If you're making a list of the worst comic book-based movies of all time, Judge Dredd probably isn't in the #1 slot, but it's almost certainly very close to the top.
Upon its release in June of 1995, the movie received critical reviews that could charitably be described as poor. Reaction from longtime Dredd fans wasn't any better. The film even churned up a bit of controversy, due to the fact that the titular character removes his helmet during the course of the story -- something he'd almost never do on the page. It was widely believed that the studio, the Disney-owned Hollywood Pictures, didn't want to pay star Sylvester Stallone millions of dollars for a role that obscured his face from the audience.
Despite a general lack of quality, Judge Dredd proves to be an interesting case study in how the screen version of a popular comic book character can go off-track. We've gathered some intriguing trivia about the making of the movie. Some of these tidbits help to explain what went wrong. Others provide a glimpse of what Judge Dredd might have been like, for better or worse, if different creative choices had been made. All of them will help you understand this notorious misfire more fully.
Here are 15 Things You Didn't Know About the Disastrous Judge Dredd Movie.
15 Stallone wanted Joe Pesci to co-star
Dredd's sidekick, to the extent that anyone like Dredd can ever have a sidekick, is Herman "Fergee" Ferguson, a hacker he previously busted for destruction of property. They're reunited on their way to a penal colony after Dredd is framed for a murder he did not commit. From that point on, fate conspires to throw them into an adventure together.
To play the role of Fergee, Stallone wanted Joe Pesci, who'd won an Oscar for Goodfellas a few years before and was also coming off the hit Home Alone movies, as well as My Cousin Vinny. Sci-fi really wasn't Pesci's forte, though, and he passed.
Instead, Stallone went to Rob Schneider, the Saturday Night Live comedian with whom he'd very briefly shared the screen in Demolition Man. He thought Schneider was funny and could add some effective comic relief to the film. Unlike Pesci, the comic accepted.
14 A world-famous designer's costumes were rejected
Gianni Versace was one of the most famous designers in the world. Despite his death in 1997, his name continues to represent high-end fashion. The producers of Judge Dredd thought it would be a stroke of genius to have him do some costume designs for their movie.

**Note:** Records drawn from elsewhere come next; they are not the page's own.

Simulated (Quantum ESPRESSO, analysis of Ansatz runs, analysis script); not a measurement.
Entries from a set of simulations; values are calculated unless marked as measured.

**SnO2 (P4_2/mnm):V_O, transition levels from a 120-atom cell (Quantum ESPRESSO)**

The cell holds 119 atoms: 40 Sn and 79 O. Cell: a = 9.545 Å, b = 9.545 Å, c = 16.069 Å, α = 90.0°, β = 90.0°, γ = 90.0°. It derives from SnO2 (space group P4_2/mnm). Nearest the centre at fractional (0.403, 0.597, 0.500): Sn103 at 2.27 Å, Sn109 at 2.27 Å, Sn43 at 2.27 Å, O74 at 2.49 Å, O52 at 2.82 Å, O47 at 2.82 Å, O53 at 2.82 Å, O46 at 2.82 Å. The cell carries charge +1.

The concept drawings Versace delivered were less than impressive to them, however. It appeared that he didn't really understand the character or have much of an impression of how he looked on the page. Most are variations on the same idea, which is that Dredd wears what appears to be a skintight black leather leotard, combined with bulking codpiece, the likes of which would be ridiculed in Joel Schumacher's Batman & Robin two years later.
Versace's designs were rejected by the production. The website Prop Bay put the design sheets up for auction in 2012, and you can see them for yourself right here.
13 Diane Lane refused to do a revealing scene for a surprising reason
Diane Lane plays Judge Hershey in the movie. By this point in her career, the actress had firmly established herself as a versatile talent, appearing in films as diverse as Streets of Fire, Rumble Fish, and Chaplin. She was also considered, as she is today, one of the most beautiful women working in cinema. Hollywood often tries to force talented actresses into "eye candy" roles, so it's no surprise that she was asked to appear nude in Judge Dredd.
Lane said no, but for a surprising reason. She told Yahoo that she was intimidated by the prospect of having her naked rear end appearing alongside Stallone's. "I had this phobia that they were going to get my [butt] onscreen at the same time as Sylvester Stallone's [butt]," she explained. "I'm like Judge Bone and he's got these cinder blocks for glutes. I cannot be on-camera the same time as him."
12 A disappearing singer affected the soundtrack
Manic Street Preachers are a Welsh band that mixes alt-rock soundscapes with left-leaning political messages. They never really broke out into the American mainstream, although they have long had a devoted cult following. The Manics (as they're often called) were asked to contribute a song to Judge Dredd's all-star soundtrack. They agreed to write and perform a number that would be called "Judge Yr Self."
The tune never ended up on that album. Rhythm guitarist and co-lyricist Richey Edwards -- who battled alcoholism, anorexia, and a compulsion to self-mutilate when depressed -- disappeared in February 1995. The other members of the band were understandably upset about this, and certainly in no mood to record. They therefore abandoned the idea of contributing to the film.
A demo of "Judge Yr Self" eventually appeared on Lipstick Traces, a compilation CD of the band's music. Edwards was never found and is presumed dead.
11 Uncredited cameos
Judge Dredd has an impressive cast of name actors: Sylvester Stallone, Rob Schneider, Diane Lane, Max von Sydow, and Armand Assante. A few familiar names occupy supporting roles, too. Then there are the uncredited cameos. You may not have caught these, or even realized who you were seeing/hearing.
Long before he rose to conventional fame playing Hershel Greene on The Walking Dead, veteran character actor Scott Wilson had a bit part in Dredd. He plays "Pa Angel," the patriarch of a cannibal group. While his screen time is brief, his character is often vividly remembered by viewers.
On a similar note, the voice of "Central," the supercomputer that controls Mega-City One, is provided by Adrienne Barbeau. A ubiquitous TV presence in the '70s, she transitioned to film in the '80s, starring in Swamp Thing, as well as John Carpenter's The Fog and Escape From New York.
10 Stallone feuded with the director
Sylvester Stallone has written and/or directed many of the films in which he's starred. Even when he's not taking on those roles, though, he has a lot of clout in the production. Apparently, he isn't afraid to use that clout, either. He clashed with director Danny Cannon throughout the filming.
The heart of their feud was the movie's tone. Stallone believed that it should be an action movie with some comedic overtones thrown in to enhance the fun. Cannon, on the other hand, wanted something dark and gritty. The two butted heads repeatedly over how to play individual scenes. In interviews over the years, Stallone has claimed that Cannon's way of trying to assert his authority was to jump out of his director's chair and yell that everyone should fear him.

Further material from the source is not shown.